Charles Alexander Smith Passes Away
(from The Music Trade Review of October 6, 1917)

Charles Alexander Smith.

(From October 6, 1917, issue of The Music Trade Review)

Portrait of Charles Alexander Smith, founder of the C.A. Smith Piano Company in 1884, later to become the Smith, Barnes & Strohber Piano Company. Deceased September 30, 1917.


President of Smith, Barnes & Strohber Co. Dies in His Eightieth Year—Was One of the Pioneer Members of the Western Piano Trade—Host of Prominent Men Attend Funeral

CHICAGO, Ill., October 3.—Charles Alexander Smith, president of the Smith, Barnes & Strohber Co., and a pioneer and dominant factor in the Western piano trade, died at his home in Highland Park at 8 o'clock last Sunday morning, September 30, in his eightieth year. His death did not come altogether unexpectedly either to his associates or to the trade generally, as it had been known for some time that he was a sick man. Following an operation early in the year he had been obliged to give up his habit of constant daily attendance and personal supervision of the great business which he had persisted in up to that time in spite of his advanced age. In spite of his illness he had been at the office practically once a week ever since, conferring with the members of the wonderful organization which he had built up around him.
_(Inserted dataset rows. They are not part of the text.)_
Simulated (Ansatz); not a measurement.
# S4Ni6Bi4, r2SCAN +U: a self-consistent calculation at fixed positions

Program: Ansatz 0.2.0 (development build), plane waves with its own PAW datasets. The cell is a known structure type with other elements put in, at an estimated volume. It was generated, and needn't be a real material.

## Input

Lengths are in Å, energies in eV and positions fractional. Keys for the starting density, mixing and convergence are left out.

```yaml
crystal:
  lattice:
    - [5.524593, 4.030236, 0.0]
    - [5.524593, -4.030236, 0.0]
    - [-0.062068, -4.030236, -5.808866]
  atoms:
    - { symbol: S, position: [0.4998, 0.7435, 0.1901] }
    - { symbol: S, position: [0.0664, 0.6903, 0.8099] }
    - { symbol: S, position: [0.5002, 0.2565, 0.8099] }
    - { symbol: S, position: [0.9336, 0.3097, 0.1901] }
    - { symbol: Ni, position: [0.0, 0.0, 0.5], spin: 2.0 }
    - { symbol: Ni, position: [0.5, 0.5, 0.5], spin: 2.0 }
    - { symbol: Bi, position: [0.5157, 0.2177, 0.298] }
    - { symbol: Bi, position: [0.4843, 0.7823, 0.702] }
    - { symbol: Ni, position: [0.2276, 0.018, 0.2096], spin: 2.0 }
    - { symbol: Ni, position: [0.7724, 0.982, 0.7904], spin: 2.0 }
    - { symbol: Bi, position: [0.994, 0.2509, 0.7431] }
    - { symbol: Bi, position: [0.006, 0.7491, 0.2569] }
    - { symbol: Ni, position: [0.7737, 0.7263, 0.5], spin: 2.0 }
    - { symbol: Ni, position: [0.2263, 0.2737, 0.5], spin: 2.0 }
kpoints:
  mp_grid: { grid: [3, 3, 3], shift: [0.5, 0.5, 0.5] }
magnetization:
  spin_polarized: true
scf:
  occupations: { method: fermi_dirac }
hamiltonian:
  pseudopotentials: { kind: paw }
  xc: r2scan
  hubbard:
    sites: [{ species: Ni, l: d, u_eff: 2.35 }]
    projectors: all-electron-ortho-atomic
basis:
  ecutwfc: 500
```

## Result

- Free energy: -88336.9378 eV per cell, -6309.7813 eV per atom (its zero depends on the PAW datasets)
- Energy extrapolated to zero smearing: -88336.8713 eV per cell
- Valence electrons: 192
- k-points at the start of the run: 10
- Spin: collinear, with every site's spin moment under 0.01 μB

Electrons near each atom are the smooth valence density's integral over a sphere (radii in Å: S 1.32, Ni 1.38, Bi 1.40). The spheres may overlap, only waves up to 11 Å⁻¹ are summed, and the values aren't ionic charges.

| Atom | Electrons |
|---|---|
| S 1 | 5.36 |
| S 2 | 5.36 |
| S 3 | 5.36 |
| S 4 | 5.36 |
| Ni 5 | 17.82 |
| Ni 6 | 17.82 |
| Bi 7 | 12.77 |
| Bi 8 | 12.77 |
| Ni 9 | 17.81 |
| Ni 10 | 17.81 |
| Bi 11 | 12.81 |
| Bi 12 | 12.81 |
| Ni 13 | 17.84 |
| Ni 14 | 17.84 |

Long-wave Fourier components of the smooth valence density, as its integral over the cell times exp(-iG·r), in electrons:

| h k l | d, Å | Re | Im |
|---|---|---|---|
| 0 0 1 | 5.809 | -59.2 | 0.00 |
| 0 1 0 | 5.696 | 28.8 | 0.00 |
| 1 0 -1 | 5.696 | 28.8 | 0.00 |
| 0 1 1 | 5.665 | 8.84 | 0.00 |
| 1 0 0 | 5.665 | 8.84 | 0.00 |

Mr. Smith was born in Wayne County, Mich., in 1838. He came to Chicago in 1856 and engaged in the harness and saddlery hardware business. The great fire of 1871 practically put him out of business, and after that he joined a mercantile firm in St. Paul and traveled out of that city for some time. In 1884 he embarked in the piano manufacturing business under the name of C. A. Smith & Co., occupying a little building on Indiana street, near Franklin, and turning out two pianos a week. This was the nucleus of the great company of to-day, owning two of the largest plants in the piano field. The business grew very rapidly, and in 1891 a site was bought on Clybourn avenue and the present large plant was built and occupied. About this time G. K. Barnes joined the company, and it was reorganized under the name of the Smith & Barnes Piano Co. Mr. Barnes withdrew in 1898.

In 1903 the business had grown to such vast dimensions that the great plant at Milwaukee was secured in addition to the Chicago factory. In 1906 the business of the Strohber Piano Co., of Chicago, was taken over and the name again changed to the Smith, Barnes & Strohber Co.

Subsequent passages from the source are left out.